Friday, February 24, 2006

Alby's Big Day at the Vet

Last Friday I took my darling dog Alby to the vet's office the only place where he truly understands that the world is meant to revolve around him. He walks in, jumps up so that his front paws are on the check in counter, says hello to his techs and waits for a biscuit. Upon check in, he retires to the benches in the waiting room. From his perch on the bench he looks down at the other dogs sitting on the floor, unaware that this office is their office. Alby sniffs other pet owners, as if to say, "I certainly can't get on to the floor and sniff your dog's ass myself, so why don't you just describe the smell to me".


This behavior is always received with some apprehension as Alby is not only big enough to make every other dog in the waiting room look like items on a poo poo platter laid out for his snacking pleasure, but his muscular build can intimidate a sixty year old woman waiting to have the anal ducts of her poodle "Ralph" drained. This is pair with enough impending stress, so I try to keep Alby focused on me until we are called back.


When we are called, he leaps from the bench and pulls me back towards the office with no recollection of the panic attack he had in that room 4 months ago. We stop at the scale for Alby to weigh in. He weighs 105 lbs. The tech is already shaking her head in disappointment as I pretend to be appalled at this weight gain, but secretly I feel glad that someone else is getting a head shaken at them on the scale at the doctor's office. She tells me that he has gained 8 lbs. Since they last saw him, and that his target weight is in the upper 80's lower 90's. Then she states that looking through his chart he hasn't weighed in the 80's since he was 2 years old he will be 5 this year. I tell her that we are obviously pregnant as a family, and that Alby often cannot help but find himself eating for two, as the two of us don't sleep at night and share all of our snacks. I think 8 lbs. is nothing, I've gained over 50 lbs. As I plan a more thorough defense for the weight gain of us both, Alby is already pulling towards the office.

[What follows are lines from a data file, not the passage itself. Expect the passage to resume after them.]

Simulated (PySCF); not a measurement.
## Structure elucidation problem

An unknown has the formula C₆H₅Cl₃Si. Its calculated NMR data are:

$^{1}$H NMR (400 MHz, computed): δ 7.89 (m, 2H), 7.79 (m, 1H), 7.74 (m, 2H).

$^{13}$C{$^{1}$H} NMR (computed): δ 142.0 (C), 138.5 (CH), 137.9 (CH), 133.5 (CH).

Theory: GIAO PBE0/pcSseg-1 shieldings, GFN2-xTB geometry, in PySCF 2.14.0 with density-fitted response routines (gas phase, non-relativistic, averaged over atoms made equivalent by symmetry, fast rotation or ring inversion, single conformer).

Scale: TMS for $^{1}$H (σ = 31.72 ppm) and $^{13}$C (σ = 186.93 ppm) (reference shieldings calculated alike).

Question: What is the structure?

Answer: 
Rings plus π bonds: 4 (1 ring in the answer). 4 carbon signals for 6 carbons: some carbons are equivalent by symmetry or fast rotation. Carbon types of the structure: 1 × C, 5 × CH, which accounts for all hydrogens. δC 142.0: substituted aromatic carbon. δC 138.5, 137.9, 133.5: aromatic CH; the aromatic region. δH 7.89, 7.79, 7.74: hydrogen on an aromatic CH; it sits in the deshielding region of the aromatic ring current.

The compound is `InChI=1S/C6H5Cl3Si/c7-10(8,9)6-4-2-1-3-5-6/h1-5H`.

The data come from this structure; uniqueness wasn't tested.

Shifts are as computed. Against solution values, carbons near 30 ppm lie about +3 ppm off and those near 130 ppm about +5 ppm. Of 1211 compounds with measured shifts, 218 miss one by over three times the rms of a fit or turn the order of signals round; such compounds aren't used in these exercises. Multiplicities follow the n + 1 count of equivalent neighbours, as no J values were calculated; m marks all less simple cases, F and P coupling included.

We get into the office, he sits on one of the chairs and all of the blood rushes to his face. He immediately realized where he is, what he has done, what happened last time he was here, and that there is no getting out. He drools profusely. His eyes are bloodshot and his gums swell. The tech and I discuss his recent flatulence problems and the blood work he needs to have done to check on the status of his valley fever. She explains that she will take him into the back room where they do all of the blood work and surgeries and I nod in agreement, looking forward to reading the new issue of US in the magazine rack. She takes Alby's leash, walks toward the back door and comes to a dead stop as Alby will NOT walk willingly though that door. She asks if I could walk with him. I take the leash and head towards the back door, he turns and heads out the door we came in through, as if to suggest, "Or we could just leave, right mom?" I encourage him, assure him, walk him to the threshold of the back door and as he walks through it I stop. He realizes I am not with him, turns, and gives me the saddest doggy face I have ever seen in my life. Stunned silent his eyes pleaded to know why. Why would I do this to him? Hasn't he been a good companion? Shared my Cheetos, my strawberries, taken the wrap for some of my worst pregnancy gas? Why was I doing this to him?


Before taking him, the tech asked me if there was anything about him she should know and I said that she might want to put a muzzle on him while taking blood, just to be safe. When she came back in she actually said, "Well, we didn't need the muzzle, but you didn't tell me how strong he was!" As if she wasn't just in the hall when he weighted in at 105 lbs. Look at him!


The vet comes in, Alby's flatulence is again discussed at length as the vet tries to convince me to add a $40 liver test to the blood work to ensure he isn't farting because there is something wrong with his liver. I blame Dan, and say I cannot make money decisions without my husband's approval. It was only fun because it was so untrue.


On our way out to pay the bill Alby is sniffing a Shar Pei puppy, who cannot be a year old yet. I ask his 50 year old lady owner if this is alright. She says she doesn't know, but we'll see. "Either way", she says, "I need to socialize her more." I pull Alby away stating that she might want to practice "socializing" her dog with a dog that won't eat hers if it shows the slightest sign of aggression. Not to mention that no one seems to notice that it might be difficult for me to maneuver over 300 lbs. (Alby and my pregnant self combined) if the shit went down.